Emails to supporters seek small-dollar donations in exchange for campaign coffee mugs or a chance to win dinner with the president. The campaign's website helps supporters find local events, plan meetings and raise money while its digital team develops the next big thing.
If Obama broke new ground in 2008 using email, text messages and the Web to reach voters, Obama version 2.0 campaign strategy plans to take the new media Web campaign to the next level – by taking advantage of the expansive roles that the Internet and social media are playing in voters' lives.
"The successful [2012] campaign is going to be one that integrates all the various elements of the digital channel – email, text, website, mobile apps, and social networks – together as one digital program and also mixing the digital program together with the offline reality of field organizations," said Joe Rospars, the Obama campaign's chief digital strategist.
"In the end," Rospars said, "all the digital stuff is in service of the offline organizing to ultimately persuading voters and turning them out."

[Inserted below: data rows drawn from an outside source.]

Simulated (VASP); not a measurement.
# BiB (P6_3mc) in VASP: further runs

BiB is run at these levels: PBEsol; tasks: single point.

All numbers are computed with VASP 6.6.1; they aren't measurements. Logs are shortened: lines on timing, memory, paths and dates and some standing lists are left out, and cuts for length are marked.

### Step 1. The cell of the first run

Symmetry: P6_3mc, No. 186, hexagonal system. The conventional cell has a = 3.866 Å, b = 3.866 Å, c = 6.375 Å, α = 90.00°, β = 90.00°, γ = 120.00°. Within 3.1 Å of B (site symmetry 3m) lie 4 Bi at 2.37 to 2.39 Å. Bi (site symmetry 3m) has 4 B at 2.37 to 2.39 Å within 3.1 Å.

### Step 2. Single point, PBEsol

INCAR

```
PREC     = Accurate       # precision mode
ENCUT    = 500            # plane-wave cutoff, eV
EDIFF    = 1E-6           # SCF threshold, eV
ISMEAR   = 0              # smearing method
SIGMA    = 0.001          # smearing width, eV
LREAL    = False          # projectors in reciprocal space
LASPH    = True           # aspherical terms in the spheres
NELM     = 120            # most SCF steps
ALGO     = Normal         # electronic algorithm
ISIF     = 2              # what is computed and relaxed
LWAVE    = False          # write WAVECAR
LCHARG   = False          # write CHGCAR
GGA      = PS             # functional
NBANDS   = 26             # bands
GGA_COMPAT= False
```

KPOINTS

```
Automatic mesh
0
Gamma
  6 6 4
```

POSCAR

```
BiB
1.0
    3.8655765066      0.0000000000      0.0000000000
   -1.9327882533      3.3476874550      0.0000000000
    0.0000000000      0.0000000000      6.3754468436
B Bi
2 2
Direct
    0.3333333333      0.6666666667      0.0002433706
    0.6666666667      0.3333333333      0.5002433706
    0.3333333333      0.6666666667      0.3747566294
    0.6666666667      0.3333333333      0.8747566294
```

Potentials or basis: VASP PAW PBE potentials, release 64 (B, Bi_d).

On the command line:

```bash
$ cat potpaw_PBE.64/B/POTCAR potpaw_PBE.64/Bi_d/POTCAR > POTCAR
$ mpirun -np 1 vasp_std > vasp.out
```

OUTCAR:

Obama took advantage of a strong Internet campaign in 2008 to raise an estimated $500 million online while regularly communicating with supporters through text messages, an email list estimated at more than 13 million and content on his 2008 My Barack Obama campaign website:
- Political Campaign Opportunities in the Digital Age
- Obama's 2008 Presidential Win Changed Political Campaigning
Three years later, social media outlets like Facebook and Twitter have exploded, smart phones and apps are more prevalent, tablet computers are on the rise, and most Americans are online. When Obama announced his presidential campaign in 2007, Facebook had fewer than 20 million users worldwide. That number has now surpassed 500 million.
"There's no online and offline organizing. There's organizing," said Jeremy Bird, Obama's national field director, during a session at Netroots Nation in Minneapolis.
Huffington Post:The 2012 Republican presidential field has also embraced the Web and social media, turning to Facebook and Twitter to launch their campaigns and directing supporters to Facebook sites for videos, messages and online discussions. Digital strategists say Obama's campaign has an advantage over the Republican field because of the work his camp conducted in 2008 and the months it will have before Republicans coalesce around a challenger.
The Obama campaign declines to say how many of its supporters have clicked the "I'm In!" button, but Facebook brings Obama's campaign to millions of news feeds, allowing supporters to share content, plan events and recruit friends in ways that email couldn't in 2008.
"If you're my friend and I see that you're going out to canvass this weekend for Barack Obama, I'm much more likely to participate because I know my friends are doing it," said Stephen Geer, a former director of email and online fundraising for Obama for America. He's now vice president of new media at OMP, a Washington fundraising and communications firm.
Facebook has grown in prominence in political campaigns since 2008 – for example, more than 12 million people clicked the "I Voted" button in 2010, signifying that they had cast ballots, compared with about 5.4 million in 2008. A recent study by the Pew Internet & American Life Project found that Facebook users are more likely to engage in political activity than someone who browses the Internet or uses other social media services.
Twitter, meanwhile, was still in its infancy when Obama first ran for president and played little role in that campaign. This time, Obama has signaled the value of his (at)barackobama handle, telling supporters he'll regularly send personal tweets signed "-BO."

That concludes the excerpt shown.